Cable news has to stop referring to this incident as a "violent fight." A "fight" involves two people hitting each other, not—as is alleged in this case—a woman cowering in a car while a man punches and bites her. If Rihanna had called the police beaten and bloodied and alleging an attack of this nature by a stranger, no one would be calling it a "fight." They'd say that a man was being accused of severely beating and choking a young woman half his size.

Myth No. 2: Evolution makes us do it

Steven Stosny, a counselor and founder of an organization that treats anger-management issues believes that the tragic tendency of women to return to the men who hurt them (battered-woman syndrome) is a product of evolution. Stosny was quoted on as saying "To leave an attachment relationship—a relationship where there's an emotional bond—meant certain death by starvation or saber-tooth tiger."

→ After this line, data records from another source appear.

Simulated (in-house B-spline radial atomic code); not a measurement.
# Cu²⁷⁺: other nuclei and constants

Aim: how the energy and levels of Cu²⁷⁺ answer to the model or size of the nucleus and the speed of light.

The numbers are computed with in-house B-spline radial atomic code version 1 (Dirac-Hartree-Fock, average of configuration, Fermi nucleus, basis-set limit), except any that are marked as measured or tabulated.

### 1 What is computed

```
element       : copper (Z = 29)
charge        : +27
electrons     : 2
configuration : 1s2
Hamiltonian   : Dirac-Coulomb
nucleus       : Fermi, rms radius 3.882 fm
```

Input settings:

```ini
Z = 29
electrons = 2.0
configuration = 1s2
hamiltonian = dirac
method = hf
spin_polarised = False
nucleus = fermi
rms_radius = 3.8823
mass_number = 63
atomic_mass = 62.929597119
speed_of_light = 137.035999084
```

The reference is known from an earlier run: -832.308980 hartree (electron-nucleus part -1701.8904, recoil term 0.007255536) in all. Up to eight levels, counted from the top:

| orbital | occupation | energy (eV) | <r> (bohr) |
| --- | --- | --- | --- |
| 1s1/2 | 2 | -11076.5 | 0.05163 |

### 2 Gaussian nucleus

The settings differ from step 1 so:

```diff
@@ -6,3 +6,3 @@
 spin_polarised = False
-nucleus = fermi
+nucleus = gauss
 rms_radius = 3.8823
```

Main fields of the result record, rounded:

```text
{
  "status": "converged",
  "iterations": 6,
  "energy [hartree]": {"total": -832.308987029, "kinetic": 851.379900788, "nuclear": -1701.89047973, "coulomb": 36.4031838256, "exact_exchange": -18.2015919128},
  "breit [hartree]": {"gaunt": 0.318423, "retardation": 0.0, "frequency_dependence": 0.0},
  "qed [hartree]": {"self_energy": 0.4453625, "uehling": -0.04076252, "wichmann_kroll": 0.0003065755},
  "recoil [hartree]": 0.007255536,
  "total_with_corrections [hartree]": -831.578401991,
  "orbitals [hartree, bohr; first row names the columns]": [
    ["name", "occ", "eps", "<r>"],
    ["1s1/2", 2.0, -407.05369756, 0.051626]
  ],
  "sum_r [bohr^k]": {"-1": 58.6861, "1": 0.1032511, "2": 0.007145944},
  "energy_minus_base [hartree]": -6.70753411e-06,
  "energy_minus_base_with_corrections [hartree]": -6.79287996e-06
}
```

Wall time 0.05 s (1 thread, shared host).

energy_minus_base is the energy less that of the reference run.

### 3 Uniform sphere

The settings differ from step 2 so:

Apologies to Mr. Stosny, but that is the most ridiculous thing I have ever heard. This is the kind of argument that really boils my blood because it seems to naturalize the torture of women. Very little is known about the emotional attachments of early humans. And trust me, after 50,000 years, our fear of saber-tooth tigers has abated. In most domestic-abuse cases, we're talking about a situation where one person is wielding power over an individual through pain, fear and domination. It's not about being scared to leave because of the dangers that await you in the world, it's about being too scared of what's at home to leave.

Myth No. 3: People make mistakes. Give the guy a break

When singer Kanye West talked about the Rihanna-Brown case with his VH1 audience recently, he asked: "Can't we give Chris a break? ... I know I make mistakes in life." Kanye's not the only one saying this kind of thing, so let's get something straight: People leave the oven on or fry turkeys in the garage and burn their house down. One may even accidentally step on the gas instead of the brake and run over the family cat. Mistakes resulting in tragic consequences happen all the time. But one cannot mistakenly beat someone up. You do not accidentally give someone black eyes, a broken nose and a split lip.

Myth No. 4: Brown said he was sorry and they're working it out

Experts will tell you that domestic violence is an escalating series of attacks (not fights) designed to increase a victim's dependence on her abuser. According to the police documents released last week, Rihanna told police that Brown had hit her before and it was getting worse. Sorry means you don't do it again. In discussions about abuse, we need to make it clear that sorry is not enough.

Myth No. 5: She's young, rich and beautiful. If it was really as bad as the media says, she'd leave

The secret to the abuser's power is not only making his victim dependent on him, but convincing her that she is to blame for the attack. No amount of money or fame can protect someone from the terrible cycle of emotional dependence, shame and fear that keeps them with abusive partners. Women who are abused look for ways they may have "provoked" an attack, finding fault with their own behavior to explain the unexplainable—why would someone they love hurt them? And it doesn't help when people outside the relationship blame the victim. In this case, Phylicia Thompson, a cousin of Brown's, told "Extra TV" that, "Chris was not brought up to beat on a woman. So it had to be something to provoke him for Chris to do it." As the rumors swirl about whether Rihanna is back with Brown, understand that those who are abused do not stay with their abusers because they want to be beaten again, or because they are really at fault; it's usually because they feel trapped and guilty.

You may have noticed that the words power, control and domination running through my rant. That was purposeful. What we need to remember, and what we need to teach our children, is that yes, you should never hit anybody and you should never let anybody hit you. But, we also need to tell them that love does not guarantee respect and that any relationship they find themselves involved in should be based on both equally.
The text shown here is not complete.